Most year-end industry roundups recycle the same talking points: AI is changing things, micro influencers are having a moment, video is winning. The actual shifts in 2025 are more specific and more consequential for working creators. The deal flow looks different than it did 18 months ago. Here is what changed and what creators should do about it.
The shift from one-off to retainer
The single largest structural change in 2025 is the shift away from single-post brand deals toward multi-month retainers and ambassador programs. Brand budgets that used to fund 12 single posts across 12 different creators now fund 4 quarterly programs with 4 creators. The total brand spend is similar. The distribution is concentrated.
For creators, this is a barbell. The creators who land retainer programs see meaningful revenue stability. The creators who relied on volume of one-off deals are seeing fewer opportunities. The takeaway is to optimize for becoming a brand's repeat partner rather than chasing many small deals from different brands.
Whitelisting became standard, then became an issue
Whitelisting (brands running paid ads through the creator's handle) was a niche request three years ago. By 2025 it is in the majority of brand contracts. The problem is that many creators agreed to it without negotiating compensation or limits, and now those brands are spending significant ad budget without the creator seeing additional revenue.
The mature posture for 2026 is to treat whitelisting rights as a separately priced line item from the start. Standard pricing is 25 percent of the base fee per month of whitelisting, or 5 to 20 percent of the ad spend, whichever is higher. Brands resist this initially and accept it when held firm.
TikTok Shop reshaped fitness and beauty deals
TikTok Shop's growth in the US accelerated through 2025 and changed how supplement, apparel, and beauty brands structure creator deals. The hybrid model of a smaller upfront fee plus a percentage commission on attributed sales is now standard for many fitness and beauty deals. Top performing creators in these categories now earn more from commission than from upfront fees.

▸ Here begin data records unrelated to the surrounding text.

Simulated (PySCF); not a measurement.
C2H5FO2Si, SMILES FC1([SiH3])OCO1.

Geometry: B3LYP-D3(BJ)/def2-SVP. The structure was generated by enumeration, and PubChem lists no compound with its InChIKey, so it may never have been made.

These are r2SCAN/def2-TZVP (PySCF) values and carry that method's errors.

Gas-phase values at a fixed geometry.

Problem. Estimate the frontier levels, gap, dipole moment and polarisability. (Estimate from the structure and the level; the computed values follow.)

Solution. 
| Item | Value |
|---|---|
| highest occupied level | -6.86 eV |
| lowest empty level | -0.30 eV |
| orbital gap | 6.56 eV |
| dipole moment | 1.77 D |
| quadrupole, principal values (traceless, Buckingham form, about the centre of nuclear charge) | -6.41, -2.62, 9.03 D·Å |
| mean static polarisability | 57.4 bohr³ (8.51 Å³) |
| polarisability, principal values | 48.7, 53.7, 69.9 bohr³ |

The catch is that the model favors creators with proven conversion. Newer creators get offered worse splits or pure commission deals with no guarantees. Negotiating a base fee even on commission-heavy deals remains the right move.
Long-form is having an actual moment
YouTube long-form returned to brand priority lists in 2025 in a way that surprised even YouTube. Brands that had been allocating budget heavily to short-form started adding long-form integrations back into mix because of measurable brand recall improvements over time. The implication for creators with serious YouTube presence is that long-form integration deals are the highest dollar value opportunities in the market right now.
The micro influencer pendulum swung back
The 2024 narrative was that micro influencers (under 100 thousand followers) were the future of brand spend. The 2025 reality is that brand budget actually concentrated upward into mid-tier and macro creators because the operational cost of managing many micro creators outweighed the savings. Mid-tier creators (250 thousand to 1 million) saw the strongest deal volume growth in 2025.
This does not mean micro creators are out of the game. It means brands working with micros now do so through aggregator platforms or programs, not direct deals. If you are a micro creator hoping for direct brand deals at scale, the path is harder than it was a year ago.
Performance reporting is the new minimum
Brands no longer accept post-campaign reports that consist of platform analytics screenshots. The minimum bar is now a one-page recap that includes audience overlap with the brand's customer base, attribution data where available (affiliate clicks, custom codes, link in bio traffic), and creator commentary on what performed and what to change. Creators who deliver this level of reporting have measurably higher repeat rates.
What creators should actually do
Three things matter most heading into 2026. First, position your account for retainer thinking, not single-post thinking. Brands evaluate ongoing fit, not one-off ROI. Second, get sophisticated about contract terms, especially usage rights and whitelisting, because the dollars hiding in those clauses now exceed the dollars in the headline fee for most active creators. Third, treat post-campaign reporting as part of the deliverable, because the brands that will book you twice are the ones who get a real recap from you the first time.